Does anyone see the writing on the wall?
Apple is about ready to start using its A chip (ARM-based) with something more than a tablet. Things like an iPad Pro aka very thin MacBook Air, which may or may not be the same device, no longer need to depend on Intel for the chips. Apple is getting pretty close to be able to put their own chip in a device that is a pro-sumer device - light professional use device - that can do more than the iPad is allowed to do.
I'm fully expecting such a device to emerge soon (perhaps within a year), and I believe there is going to be a "laptop" and a "tablet" GUI on this device. How will Apple implement this is anyone's guess. Apple execs have repeatedly denied a rumor that Apple is working on a hybrid OS that will integrate OS X with iOS. However, who is to say that Apple cannot implement this dual-OS paradigm in one device using virtual machines, something similar to the way this is done in Linux KVM? Both OSes may be able to get direct access to the kernel and use the same database for common applications, such as Mail, Safari, Notes, Contacts, Reminders, iMessage, FaceTime, Pages, Numbers, Keynote, Photos, etc. This would not be a "hybrid" OS per se. Instead, this would be two OSes running on the same hardware and getting a direct access to the same kernel while keeping all of the data in the same databases.
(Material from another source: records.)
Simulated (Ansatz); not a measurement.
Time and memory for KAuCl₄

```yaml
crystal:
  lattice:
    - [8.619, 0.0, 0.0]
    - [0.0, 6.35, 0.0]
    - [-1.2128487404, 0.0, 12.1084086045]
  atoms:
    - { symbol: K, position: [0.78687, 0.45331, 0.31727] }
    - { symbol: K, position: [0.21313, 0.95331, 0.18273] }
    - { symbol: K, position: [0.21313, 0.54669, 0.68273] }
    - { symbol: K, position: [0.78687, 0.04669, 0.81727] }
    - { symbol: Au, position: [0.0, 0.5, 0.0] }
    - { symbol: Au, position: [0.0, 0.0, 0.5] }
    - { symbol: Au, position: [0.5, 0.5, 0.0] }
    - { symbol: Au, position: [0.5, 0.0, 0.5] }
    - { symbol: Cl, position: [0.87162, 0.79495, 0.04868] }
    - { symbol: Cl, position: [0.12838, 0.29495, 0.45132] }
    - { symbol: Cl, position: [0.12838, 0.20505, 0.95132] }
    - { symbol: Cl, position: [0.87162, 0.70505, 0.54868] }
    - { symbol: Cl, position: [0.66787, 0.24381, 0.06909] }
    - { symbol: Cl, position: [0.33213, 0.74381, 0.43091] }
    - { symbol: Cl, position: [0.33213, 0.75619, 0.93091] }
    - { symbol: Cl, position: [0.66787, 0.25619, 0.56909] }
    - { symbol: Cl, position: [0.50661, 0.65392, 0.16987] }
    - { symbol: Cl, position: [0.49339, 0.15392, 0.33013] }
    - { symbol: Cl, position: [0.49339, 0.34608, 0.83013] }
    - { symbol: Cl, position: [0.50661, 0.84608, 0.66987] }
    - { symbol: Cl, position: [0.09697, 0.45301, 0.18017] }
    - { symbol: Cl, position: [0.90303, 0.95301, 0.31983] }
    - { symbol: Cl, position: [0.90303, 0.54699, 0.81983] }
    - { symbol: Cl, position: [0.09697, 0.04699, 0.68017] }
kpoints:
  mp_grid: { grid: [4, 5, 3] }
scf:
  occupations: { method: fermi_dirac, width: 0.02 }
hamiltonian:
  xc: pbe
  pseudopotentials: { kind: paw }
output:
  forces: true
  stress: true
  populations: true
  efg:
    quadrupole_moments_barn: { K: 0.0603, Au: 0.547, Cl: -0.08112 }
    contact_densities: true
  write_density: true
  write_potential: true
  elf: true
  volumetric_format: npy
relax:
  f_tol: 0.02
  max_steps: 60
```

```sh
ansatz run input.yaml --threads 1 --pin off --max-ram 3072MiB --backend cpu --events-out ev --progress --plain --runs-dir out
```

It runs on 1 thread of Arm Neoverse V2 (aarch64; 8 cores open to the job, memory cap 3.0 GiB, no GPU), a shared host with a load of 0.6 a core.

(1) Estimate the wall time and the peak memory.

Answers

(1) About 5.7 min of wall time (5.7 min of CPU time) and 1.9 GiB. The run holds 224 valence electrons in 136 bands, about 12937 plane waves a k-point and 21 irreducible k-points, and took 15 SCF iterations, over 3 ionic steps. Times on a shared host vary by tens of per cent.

I would absolutely buy such a device. As an engineer, I need to have a device that is more capable than iPad, but yet can function in the tablet mode when I am not doing professional work on it.
And no, I will not just go a buy a Surface. Surface is an example on how not to integrate a Desktop OS with a mobile OS. Having two versions of a mail client, a web browser, etc. is not the kind of integration I'm looking for.